Help please: adapting disk thresholds per host

Hi all,

We recently put in an Icinga monitoring system and have a couple of servers that we would like to change the disk thresholds for because they’re caching servers that constantly sit at a high usage level.

We’re trying to override it in the hosts configuration but it seems to just ignore it. If we adjust vars.disk_cfree or wfree in the services configuration files (as per the commented out lines in the services.conf extract below) it works perfectly but obviously affects all systems that have that service. If we try this in hosts nothing changes:

	object Host "server001" {
		address = "1.2.3.4"
		vars.os = "Linux"
		vars.application = "my-application"
		import "my-additonal-application-checks"
		vars.disk_wfree = "2%"
		vars.disk_wfree = "1%"
	}

According to what we’ve seen on variables precedence we would expect variables in hosts’ conf files to take priority over those on the service, so we must be doing something wrong.

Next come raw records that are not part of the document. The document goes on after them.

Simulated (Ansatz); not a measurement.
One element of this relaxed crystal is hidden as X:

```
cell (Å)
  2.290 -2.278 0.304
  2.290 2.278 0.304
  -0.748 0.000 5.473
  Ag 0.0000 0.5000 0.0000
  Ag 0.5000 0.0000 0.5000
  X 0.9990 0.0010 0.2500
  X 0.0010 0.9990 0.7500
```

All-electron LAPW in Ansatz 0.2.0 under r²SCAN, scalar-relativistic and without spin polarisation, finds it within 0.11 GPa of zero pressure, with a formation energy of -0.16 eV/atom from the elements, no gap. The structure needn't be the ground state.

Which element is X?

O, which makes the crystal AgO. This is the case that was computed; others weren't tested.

I’m new to Icinga so please excuse any misunderstandings or superfluous information; I’m not quite sure what’s standard. Our configuration is as below (it seems pretty logical so I imagine it’s fairly normal):

Hosts are configured in conf.d/hosts as below:

	object Host "server001" {
		address = "1.2.3.4"
		vars.os = "Linux"
		vars.application = "my-application"
		import "my-additonal-application-checks"
	}

Hosts are added to hostgroups in hostgroups.conf:

	object HostGroup "linux-servers"  {
	  display_name = "Linux Servers"
	  assign where host.vars.os == "Linux"
	}

Services are then applied according to services.conf files:

	apply Service "Disks" to Host {
	  display_name = "Linux Disks"
	  import "by_ssh"
	  vars.by_ssh_command = "/usr/lib64/nagios/plugins/check_disk"
	  vars.by_ssh_arguments = {
		 "-X" = {
		  value = "$disk_exclude_type$"
		  description = "Ignore all filesystems of indicated type (may be repeated)"
		  repeat_key = true
		}
		"-w" = {
		  value = "$disk_wfree$"
		  description = "Exit with WARNING status if less than INTEGER units of disk are free or Exit with WARNING status if less than PERCENT of disk space is free"
		  required = true
		  order = -3
		}
		"-c" = {
		  value = "$disk_cfree$"
		  description = "Exit with CRITICAL status if less than INTEGER units of disk are free or Exit with CRITCAL status if less than PERCENT of disk space is free"
		  required = true
		  order = -3
		}
		"-u" = {
		  value = "MB"
		}
	  }
	 # vars.disk_wfree = "2%"
	 # vars.disk_cfree = "1%"
	  vars.disk_exclude_type = [
		"none",
		"tmpfs",
		"sysfs",
		"proc",
		"configfs",
		"devtmpfs",
		"devfs",
		"mtmfs",
		"tracefs",
		"cgroup",
		"fuse.gvfsd-fuse",
		"fuse.gvfs-fuse-daemon",
		"fdescfs",
		"overlay",
		"nsfs",
		"squashfs"
	  ]
	  assign where "linux-servers" in host.groups && host.name != NodeName
	}

Hi and welcome :slight_smile:,

you need to hand over the parameters from your host to the service.
You already defined the parameters on the host level:

vars.disk_wfree = "2%"
vars.disk_cfree = "1%"

and on the service definition reference the parameters from the host with:

vars.disk_wfree = host.vars.disk_wfree
vars.disk_cfree = host.vars.disk_cfree

This requires that on the host are always the parameters set but you can do a fallback to a default value when the parameters are not set, example with disk_wfree:

// check if disk_wfree is set on host level
if (host.vars.disk_wfree) {
    // use value from host
    vars.disk_wfree = host.vars.disk_wfree
} else {
    // fallback to defaut 
    vars.disk_wfree = "2%"
}

PS: Looks like a typo on the host definition, you defined disk_wfree twice.

Greetz

Thanks for the great reply Alex - that’s interesting, it seems to work backwards to how I would think it would be done, but I’m happy either way!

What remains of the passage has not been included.